In general, R is really not meant for in-place file editing, and I'm aware of no (currently available) tools that support it in any context. Even unixy-tools like sed
do fast editing but still do not do it technically "in-place" (even if it hides how it does it). (There might be some that do, but perhaps not with the ease-of-access that you want.)
There is one notable exception, a file format that is designed for in-place editing (well, interaction). It includes significant in-place addition, filtering, replacement, and deletion operators. And for the most part, it generally does this without needing to increase the file size while doing so. It's SQLite.
For example,
library(DBI)
# library(RSQLite) # don't need to load it, just need to have it available
fname <- "./iris.sqlite3"
con <- dbConnect(RSQLite::SQLite(), fname)
file.info(fname)$size
# [1] 0
dbWriteTable(con, "iris", iris)
# [1] TRUE
file.info(fname)$size
# [1] 16384
dbGetQuery(con, "select * from iris where [Sepal.Length]=4.7 and [Sepal.Width]=3.2 and [Petal.Length]=1.6")
# Sepal.Length Sepal.Width Petal.Length Petal.Width Species
# 1 4.7 3.2 1.6 0.2 setosa
file.info(fname)$size
# [1] 16384
dbExecute(con, "update iris set [Species]='virginica' where [Sepal.Length]=4.7 and [Sepal.Width]=3.2 and [Petal.Length]=1.6")
# [1] 1
dbGetQuery(con, "select * from iris where [Sepal.Length]=4.7 and [Sepal.Width]=3.2 and [Petal.Length]=1.6")
# Sepal.Length Sepal.Width Petal.Length Petal.Width Species
# 1 4.7 3.2 1.6 0.2 virginica
dbDisconnect(con)
file.info(fname)$size
# [1] 16384
Pros
- It is cross-platform. It is more prolific than most people realize, being a required internal component of the Firefox browser and the Android OS. (Many others, too.)
- Additionally, drivers exist in most programming languages, including R, python, ruby, and many too many to list here.

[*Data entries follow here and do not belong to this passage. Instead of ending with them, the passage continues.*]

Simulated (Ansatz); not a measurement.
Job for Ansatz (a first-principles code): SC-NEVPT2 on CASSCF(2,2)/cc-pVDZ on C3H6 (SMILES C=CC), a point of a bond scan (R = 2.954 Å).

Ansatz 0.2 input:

- There is really no practical limits to the amount of data that can be stored in a single SQLite file. It theoretically supports up to 140TB (https://www.sqlite.org/whentouse.html), though if you're getting this large, there are many (justified) arguments towards different solutions.
- Pulling data is built on the SQL standard, and though it is not 100% compliant, it is pretty darn close. Query time/performance is predicated on your query size, but generally pretty fast (ref: Will SQLite performance degrade if the database size is greater than 2 gigabytes?)
- In fact, it can be faster than individual file operations.
Cons
- There will be "overhead" in the file size. Notable is that
iris
takes under 7K of memory (see object.size(iris)
) yet the filesize starts at 16K. With larger data, the gap ratio (file size to actual data) will shrink. (I did the same things with ggplot2::diamonds
; the object is 3456376 bytes and the file size is 3780608, less than 10% larger.)
- The file size will increase when SQLite deems necessary. This is based on many factors outside the scope of R and this question/answer.
- If you delete a lot of data, the file size does not immediately reduce to accommodate that ... see change sqlite file size after "DELETE FROM table" (hint:
vacuum
)
- There are many tools that will easily/immediately import data from this file format, but notably absent is Excel and Access. It is feasible with SQLite-ODBC, but takes a little elbow-grease to do it. (I'm fine with it, but not all users will be, and some enterprise networks make this step difficult or specifically disallowed.)
SQLite-file-as-CSV
You can treat it like a file when importing, if you want to import all of it:
con <- dbConnect(RSQLite::SQLite(), fname)
iris2 <- dbGetQuery(con, "select * from iris")
dbDisconnect(con)
as compared to
iris2 <- read.csv("iris.csv", stringsAsFactors = FALSE)
If you want to get fancy:
import_sqlite <- function(fname, tablename = NA) {
if (length(tablename) > 1L) {
warning("the condition has length > 1 and only the first element will be used")
tablename <- tablename[[1L]]
}
con <- DBI::dbConnect(RSQLite::SQLite(), fname)
on.exit(DBI::dbDisconnect(con), add = TRUE)
available_tables <- DBI::dbListTables(con)
if (length(available_tables) == 0L) {
stop("no tables found")
} else if (is.na(tablename)) {
if (length(available_tables) == 1L) {
tablename <- available_tables
}
}
if (tablename %in% available_tables) {
tablename <- DBI::dbQuoteIdentifier(con, tablename)
qry <- sprintf("select * from %s", tablename)
out <- tryCatch(list(data = DBI::dbGetQuery(con, DBI::SQL(qry)),
err = NULL),
error = function(e) list(data = NULL, err = e))
if (! is.null(out$err)) {
stop("[sqlite error] ", out$err$message)
} else {
return(out$data)
}
} else {
stop(sprintf("table %s not found", DBI::dbQuoteIdentifier(con, tablename)))
}
}
head(import_sqlite("iris.sqlite3"))
# Sepal.Length Sepal.Width Petal.Length Petal.Width Species
# 1 5.1 3.5 1.4 0.2 setosa
# 2 4.9 3.0 1.4 0.2 setosa
# 3 4.7 3.2 1.3 0.2 setosa
# 4 4.6 3.1 1.5 0.2 setosa
# 5 5.0 3.6 1.4 0.2 setosa
# 6 5.4 3.9 1.7 0.4 setosa
(I'm not offering that function as anything other than a proof-of-concept that you can interact with the single file as if it were a CSV. There are some safeguards in there but is really just a hack for the sake of this question.)